6 Comments
User's avatar
Mike Smitka's avatar

A more diverse sensor suite potentially extends the operational domain – microwave (radar), infrared (lidar) and visible light (RGB cameras). I don't know of any of the big players using infrared cameras, but I have seen a demo and talked to a German OEM that was contemplating adoption. It offered camera-quality resolution instead of a lidar point cloud, using a bunch of signal enhancement techniques (which I've seen used with radar) to cut through fog.

That's a different set of issues from the software/statistical issues you address. What I don't know is whether Waymo's operational experience validates that, or whether additional sensors don't add enough delta to offset conditions that generate poor RGB camera sensitivity.

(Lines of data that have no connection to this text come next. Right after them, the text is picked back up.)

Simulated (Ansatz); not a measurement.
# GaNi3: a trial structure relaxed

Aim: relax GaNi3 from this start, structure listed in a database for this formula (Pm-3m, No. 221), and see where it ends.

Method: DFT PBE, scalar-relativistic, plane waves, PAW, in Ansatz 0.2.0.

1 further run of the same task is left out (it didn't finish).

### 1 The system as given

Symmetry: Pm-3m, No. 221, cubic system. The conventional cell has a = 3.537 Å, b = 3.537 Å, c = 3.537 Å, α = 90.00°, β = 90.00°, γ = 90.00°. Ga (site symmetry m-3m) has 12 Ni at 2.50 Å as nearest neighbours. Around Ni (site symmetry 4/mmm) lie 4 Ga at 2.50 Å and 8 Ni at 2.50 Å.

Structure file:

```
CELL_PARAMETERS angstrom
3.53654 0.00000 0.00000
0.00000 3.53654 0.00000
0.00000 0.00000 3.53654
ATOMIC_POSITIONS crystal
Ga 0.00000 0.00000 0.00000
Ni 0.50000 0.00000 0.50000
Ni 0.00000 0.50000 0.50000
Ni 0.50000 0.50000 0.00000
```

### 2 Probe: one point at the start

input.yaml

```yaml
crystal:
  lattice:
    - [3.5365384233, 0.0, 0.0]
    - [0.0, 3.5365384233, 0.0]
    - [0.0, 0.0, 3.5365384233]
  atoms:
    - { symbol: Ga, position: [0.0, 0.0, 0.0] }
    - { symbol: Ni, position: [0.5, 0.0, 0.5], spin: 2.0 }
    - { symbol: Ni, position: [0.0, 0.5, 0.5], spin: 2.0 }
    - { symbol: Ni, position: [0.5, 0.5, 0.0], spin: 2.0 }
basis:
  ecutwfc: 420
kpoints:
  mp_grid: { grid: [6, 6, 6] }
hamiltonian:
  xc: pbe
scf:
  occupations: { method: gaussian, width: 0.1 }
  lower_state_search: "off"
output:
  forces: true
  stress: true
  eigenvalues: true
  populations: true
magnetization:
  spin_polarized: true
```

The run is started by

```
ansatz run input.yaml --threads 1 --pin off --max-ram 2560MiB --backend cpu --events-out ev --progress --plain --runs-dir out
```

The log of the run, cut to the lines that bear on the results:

Another related issue is that as a practical matter any commercial ride hailing service requires a high underlying demand density to achieve a viable level of capacity utilization. That means that geofencing is not the barrier that many claim, because service will never be available in a rural area such as where I live, where there are no taxis or Ubers for a population of 35,000. Manhattan is a great market for ride hailing. Get much into Long Island or Westchester County or the Jersey suburbs and that's no longer the case.

Roy White's avatar

The tradeoff is also compute power vs sensors. Maybe, just maybe, Tesla can get to FSD with only cameras, but at what cost in time and compute? Tesla has already had to upgrade for free those with Hardware 2.0 or 2.5 who purchased “FSD”. Musk has said those with Hardware 3 may also require an upgrade TBD and if so I assume it has to be a free upgrade for FSD purchasers. Even if camera-only is the ultimate goal, you can make a pretty good argument that in the early training and reinforcement-learning development phases the additional sensors provide multi-modal feedback that makes the camera approach better and cuts training time. And the argument that human drivers use their eyes without radar / lidar is flawed because humans make a lot of mistakes and have a lot of accidents. Yes you can fly a plane on VFR, but the ones with radar and a bevy of instruments are much safer. There’s a time to use a “Cortez burn the boats strategy” to inspire technology advancement. But there’s also times when you are being obstinate just to be “Right”. The camera-only approach of Musk seems closer to the latter.

Jack Browne's avatar

Larger fleet of "limited vision" vehicles give more opportunities for the statistical accident to occur . . so more wrecks, property and loss of life.

What is a life worth. Corvair and Pinto made similar arguments that "crashes" were exceptions.

Jack's avatar

Author was being kind to Tesla. They will never have viable Robotaxis without LiDar. Look at poor weather events that can fog or make a camera lense blurry. How about terrain that is changing or dynamic and construction zones. Having deep data is not going to help much in those environments. Many have been killed driving their Tesla because they trusted its self-autonomy tech. Lending Tree study revealed Tesla has highest crash rate of 30 car brands.

Robert Thibadeau's avatar

I personally think these systems need to be constructed as fundamentally multimodal where the modality modules can plug and play as needed when confidence in one configuration fails. The full panoply of modalities is certainly in the thousands as with human brains. Each is a data source and sink. I think what Tesla is learning with their humanoids will feed back, in an engineering sense, into the many modalities available even to the relatively impoverished sensory decision action modalities available to network connected vehicles. Clearly Tesla has bought into various modalities of communicating with people with natural language which is particularly well suited to the use case associated with robotaxis and cybercabs. Also, local intelligence may change more quickly than global intelligence.

I go back to Freud's Ego, Id, and Superego as not a bad way to think about configuration management among the modalities. https://medium.com/liecatcher/freud-and-mendaciology-5bff28651972 Current technology has all three at work but perhaps not as explicitly as Natural Language systems might find useful. Being able to understand and tell stories is essential to modality management. And cars and taxies ought to be able to dream when they need to reorganize modal use.

People are just things in the modal mix. Teslas do have microphones and speakers already. Robotaxis and cybercabs should never go silent.